The second rule says that if the first rule returned
TRUE (200 is less than the
header's length, or the header's
length is greater than 199), reject the message.
25.5.2 H* a Default for All Headers
The previous two sections have shown it is
possible to screen specific headers for properties to accept or
reject. There will be times, however, when you might wish to screen
all headers that do not have their own rule sets. Using an
* in place of the header name provides just such a
mechanism:
H*: $>ScreenAll
The * tells sendmail to pass
all headers, except those that have their own H
configuration line rule set, to the ScreenAll rule
set. Use $>+ instead of
$>, if you want to prevent
sendmail from stripping RFC2822 parenthetical
comments from each header's value.
Consider a site that sends email only to mailing lists. On such a
site, it is desirable to prevent mail that is considered spam from
going out. One way to do this is to reject all mail that contains
addresses that are either in Cc: or
Bcc: headers (good addresses should only be in
To: headers). Such a site might have an
mc file that contains the following:
LOCAL_CONFIG
C{BannedRecipientHeaders} Cc Bcc
H*: $>CheckBanned
LOCAL_RULESETS
SCheckBanned
R $* $: $&{hdr_name}
R $={BannedRecipientHeaders} $#error $@ 5.7.0 $: "553 Banned recipient header"
The LOCAL_CONFIG part of this mc file contains
two configuration commands. The first declares a class called
BannedRecipientHeaders and assigns to that class a
list of header names that should be banned, those being the
Cc: or Bcc: headers with the
colon removed.
The second configuration command starts with the wildcard form of the
H configuration command. The *
in place of a header's name causes all headers,
other than those that have their own H
configuration commands, to be screened by the
CheckBanned rule set.
The LOCAL_RULESETS part of this mc file contains
a single rule set, the CheckBanned rule set, which
contains two rules. The first rule simply replaces the workspace with
the value in the ${hdr_name}
sendmail macro. That macro contains as its
current value the name of the header passed to this rule set.

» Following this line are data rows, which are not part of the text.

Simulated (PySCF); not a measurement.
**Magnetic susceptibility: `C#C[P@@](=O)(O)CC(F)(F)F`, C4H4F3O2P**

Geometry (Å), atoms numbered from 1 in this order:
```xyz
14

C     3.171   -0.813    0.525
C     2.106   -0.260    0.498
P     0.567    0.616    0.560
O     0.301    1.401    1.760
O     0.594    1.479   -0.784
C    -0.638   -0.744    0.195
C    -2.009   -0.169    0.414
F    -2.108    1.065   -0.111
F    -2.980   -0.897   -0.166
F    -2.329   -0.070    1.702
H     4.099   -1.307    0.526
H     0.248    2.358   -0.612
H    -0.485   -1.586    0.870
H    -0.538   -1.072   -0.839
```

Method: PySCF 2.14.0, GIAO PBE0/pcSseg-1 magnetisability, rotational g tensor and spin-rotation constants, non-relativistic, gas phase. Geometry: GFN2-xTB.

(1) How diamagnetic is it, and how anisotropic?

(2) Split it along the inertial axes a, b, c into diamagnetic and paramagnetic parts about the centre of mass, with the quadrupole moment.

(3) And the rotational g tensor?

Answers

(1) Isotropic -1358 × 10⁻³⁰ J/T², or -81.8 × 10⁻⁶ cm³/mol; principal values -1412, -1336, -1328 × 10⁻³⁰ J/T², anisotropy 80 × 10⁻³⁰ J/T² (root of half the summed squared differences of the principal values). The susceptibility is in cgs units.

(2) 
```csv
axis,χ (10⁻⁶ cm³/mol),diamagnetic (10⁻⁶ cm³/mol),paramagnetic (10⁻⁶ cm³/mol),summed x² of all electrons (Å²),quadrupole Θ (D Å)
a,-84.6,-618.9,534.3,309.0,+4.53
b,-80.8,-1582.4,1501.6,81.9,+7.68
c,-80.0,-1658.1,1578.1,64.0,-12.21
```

The second rule checks, on its LHS, to see if the header name is one
of those listed in the class
$={BannedRecipientHeaders}. If the header is
found, the entire message is rejected.
Note that this example will also reject inbound mail that contains
Cc: or Bcc: headers. A better
design would include a test to be sure the message originated from
the local machine.
25.5.3 The check_eoh Rule Set
After all
headers have been processed by sendmail, a
couple of statistics become available that can be of use in screening
messages. One is the number of headers found. The other is the total
number of bytes in all the headers (including the names, colons,
whitespace, and values). If you should ever need this information,
you can process it by declaring a special rule set named
check_eoh. If that rule set exists, it will be
passed the number of headers, and the total number of bytes in all
the headers:
number of headers $| total bytes
If it exists, sendmail will call the
check_eoh rule set after all headers have
otherwise been processed.
Some users have been known to bury information in headers that should
not leave a security-conscious site. Clearly, it is not possible to
individually screen all possible headers. Instead, one approach might
simply be to reject messages that contain more than 25 headers or
more than 10000 bytes of headers. The following extract from a
site's mc file does just that:
LOCAL_CONFIG
Kcompute arith
LOCAL_RULESETS
Scheck_eoh
R $* $| $* $: $(compute l $@ 25 $@ $1 $) $| $2
R TRUE $| $* $#error $@ 5.7.0 $: "553 Too many headers"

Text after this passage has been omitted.